Re: [Issue] timer callback registered with mod_timer is getting called beforetime

From: Frederic Weisbecker
Date: Fri Sep 24 2021 - 06:38:16 EST


Hi Maninder,

On Fri, Sep 24, 2021 at 12:23:10PM +0530, Maninder Singh wrote:
> Hi,
>
>
> we are facing issue of early invocation of timer callback(kernel versio 5.4), Is it known issue for timer callback?
>
> As we checekd code if CPU responsible for updating jiffies value(lets say CPU0) has interrupts disabled for 60 ms
> and in mean time other CPU(CPU1) registers new timer for (jiffies + x) value. its callback will be called before time.
>
> As it reads old jiffies value and register callback for x jiffies afterwards, but instead it is called
> at x - y jiffies. (y is lapsed period which CPU 1 does not know from jiffies)
>
>
> CPU 0 CPU 1
>
> // last jiffies updated
> local_irq_disable(); do_some_work()
> do_work() ....
> ... ....
> ... ....
> ... // 60 ms mod_timer(&timer, jiffies + x); // read old jiffies value
> local_irq_enable() ...
> // new jiffies updated with // timer interrupt reads updated jiffies and calls callback function where x was not actually passed on HW clock.
> // jiffies + 16
>
>
> we tried with TC (with 500 ms irq disable just to check behaviour, in actual issue it was 60 ms IRQ disable)
>
> // IRQs disabled on same CPU0 responsible for jiffies updation for 500 mili seconds
>
> [23.5598] ##### disable IRQs
> [24.0600] ##### registered timer 25025334960 5887 //registered timer at HW clock 25.025 seconds for 600 ms at 5887 jiffies on CPU1
>
> [24.0604] ##### ticks change abruptly 5887 124 //IQRS enabled, CPU0 increments 124 jiffies colllectively because of irq disable long time
>
> [24.1595] ##### timer called 25124783406 6037 // as per jiffies callback trigger at 6037 jiffies i.e. after 150 jiffies(600ms)
> // but HW clock is passed only 100 milliseconds.
>
>
>
> Is it known behaviour for timers?
> because only 1 CPU is assigned to update jiffies work to call do_timer utill unless it goes to idle state and pass ownership to other CPU.
>
> we tried by making all CPU to handle code for jiffies updation (it will add performance hit)
> but then no issue of abrupt jiffies change occured on system.

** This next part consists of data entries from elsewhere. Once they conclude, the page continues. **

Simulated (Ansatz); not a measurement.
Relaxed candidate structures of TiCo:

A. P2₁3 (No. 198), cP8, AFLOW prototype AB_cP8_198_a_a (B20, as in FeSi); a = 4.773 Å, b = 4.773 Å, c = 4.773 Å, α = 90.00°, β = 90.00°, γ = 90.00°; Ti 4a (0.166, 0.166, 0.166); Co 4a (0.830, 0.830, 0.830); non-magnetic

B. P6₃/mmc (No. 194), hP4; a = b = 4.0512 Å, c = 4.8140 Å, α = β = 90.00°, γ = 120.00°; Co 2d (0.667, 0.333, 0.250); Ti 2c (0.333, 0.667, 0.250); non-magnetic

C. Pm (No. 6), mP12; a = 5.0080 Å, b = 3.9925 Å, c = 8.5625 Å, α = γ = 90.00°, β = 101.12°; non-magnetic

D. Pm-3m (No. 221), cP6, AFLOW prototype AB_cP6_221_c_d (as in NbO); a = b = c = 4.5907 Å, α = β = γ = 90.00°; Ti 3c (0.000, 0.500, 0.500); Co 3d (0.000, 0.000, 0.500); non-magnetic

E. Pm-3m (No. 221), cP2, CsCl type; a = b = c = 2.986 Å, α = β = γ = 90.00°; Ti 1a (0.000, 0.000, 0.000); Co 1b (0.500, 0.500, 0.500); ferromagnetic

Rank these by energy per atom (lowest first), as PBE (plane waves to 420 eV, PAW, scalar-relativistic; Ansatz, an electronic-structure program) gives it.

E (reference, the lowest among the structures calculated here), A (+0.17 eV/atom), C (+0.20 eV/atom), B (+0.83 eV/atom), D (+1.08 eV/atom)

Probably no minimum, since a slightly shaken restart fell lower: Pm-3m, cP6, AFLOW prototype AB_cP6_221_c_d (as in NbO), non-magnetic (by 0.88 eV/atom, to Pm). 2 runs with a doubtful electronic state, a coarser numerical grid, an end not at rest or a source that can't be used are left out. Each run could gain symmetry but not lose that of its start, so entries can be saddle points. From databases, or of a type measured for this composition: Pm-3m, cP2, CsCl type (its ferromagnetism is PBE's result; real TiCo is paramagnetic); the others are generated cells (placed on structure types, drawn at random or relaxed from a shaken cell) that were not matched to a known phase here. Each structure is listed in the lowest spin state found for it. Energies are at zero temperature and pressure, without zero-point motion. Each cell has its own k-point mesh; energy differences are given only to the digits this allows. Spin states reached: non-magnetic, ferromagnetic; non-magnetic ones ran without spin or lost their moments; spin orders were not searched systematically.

First of all, are you meeting this issue specifically on NOHZ_FULL? Because
there is a pending fix for a related matter there:

https://lore.kernel.org/lkml/20210915142303.24297-1-frederic@xxxxxxxxxx/

As for what you're reporting here, I think the core problem is the fact that the
timekeeper (jiffies updater) is stuck with IRQs disabled for way too long. Even
one millisecond is too much to tolerate. Do you have any idea about the source of
that situation?

Thanks.